Shari Cohen has some tips for people looking to volunteer with children.
“It takes patience. It takes an ability to see things from a child’s point of view – which isn’t always easy to do. Take it slowly, give a lot of positive feedback, and be willing to give a child a lot of positive recognition,” she said.
Cohen knows what she’s talking about. She was named one of the Association for Women in Communications’ Detroit chapter’s eight Literacy Heroines this past May. The awards, which were presented in June, went to AWC members who serve literacy programs through libraries, schools, and non-profits, while also contributing to the success of AWC’s “Driving Literacy in the D” initiative.
“I was happy and surprised,” the Bloomfield Township resident said about the award. “Normally, you don’t expect to get any public recognition for it, it’s its own award…so it was particularly nice that they recognized me for something I find meaningful.”

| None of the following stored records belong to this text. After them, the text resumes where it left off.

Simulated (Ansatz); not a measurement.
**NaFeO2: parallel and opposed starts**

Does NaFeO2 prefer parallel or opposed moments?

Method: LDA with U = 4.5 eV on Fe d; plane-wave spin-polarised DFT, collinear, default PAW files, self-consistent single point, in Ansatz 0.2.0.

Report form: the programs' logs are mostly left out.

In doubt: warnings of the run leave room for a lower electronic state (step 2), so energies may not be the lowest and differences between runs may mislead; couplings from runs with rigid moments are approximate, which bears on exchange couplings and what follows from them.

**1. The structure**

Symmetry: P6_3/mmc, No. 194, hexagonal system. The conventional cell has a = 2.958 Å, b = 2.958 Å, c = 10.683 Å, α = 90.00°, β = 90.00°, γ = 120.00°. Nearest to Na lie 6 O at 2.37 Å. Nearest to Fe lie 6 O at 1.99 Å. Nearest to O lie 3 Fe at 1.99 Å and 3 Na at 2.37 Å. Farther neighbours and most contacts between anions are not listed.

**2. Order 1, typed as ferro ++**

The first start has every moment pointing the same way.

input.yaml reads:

Cohen – who works as a communications consultant – has volunteered for many years, working with organizations like the Oakland Literacy Council, where she worked with immigrants and adults who lacked adequate literacy skills. She currently volunteers with children through the Detroit Public Schools Volunteer Reading Corp program. She’s been a part of the latter since 2009, and has worked primarily with those in preschool through second grade.
Cohen doesn’t have a grade preference – she just enjoys working with children, especially those who are receptive and she can see progress with. Each grade comes with its own bonuses, like how preschoolers tend to just be plain fun. With the preschoolers, Cohen said she works on skills like how to hold a book, follow along sentences, and ask questions about the photos, trying to get them to understand what it means to read. Then there’s sight words and learning to write with the kindergarteners before working on vocabulary and writing sentences with the first and second graders.
She said it’s exciting to watch a child progress and know she was a part of that. Cohen does admit, though, she’s only one factor in their progress.
“Clearly, being in school, and if they have a good teacher, it makes a big difference,” Cohen said.
It also helps when they get help at home. Cohen views her role as a person who is able to assist in filling in the gaps for those struggling to read and write.
Each week she shows up at Pasteur Elementary School in Detroit ready to go. Even on the days when it can be frustrating, which happens very occasionally, Cohen still believes every single one of those children she works with has the ability to learn how to read.
That mindset – along with loving to read since she was a small child – keeps her volunteering, something she doesn’t imagine stopping any time soon.
“I think that reading is critical for success in life,” Cohen said. “If you can read you can take yourself to places, but if you can’t read, you can’t fill out a job application, you won’t understand the labels at the grocery store.”
Cohen is able to give back to the school district she graduated from too, having attended Detroit’s Vernor Elementary School.
“I feel it’s important for somebody like me to do it,” she said, “Being successful in school is so important to the future, and if I can spare the time and the energy, I’m glad to help the district where I used to go.”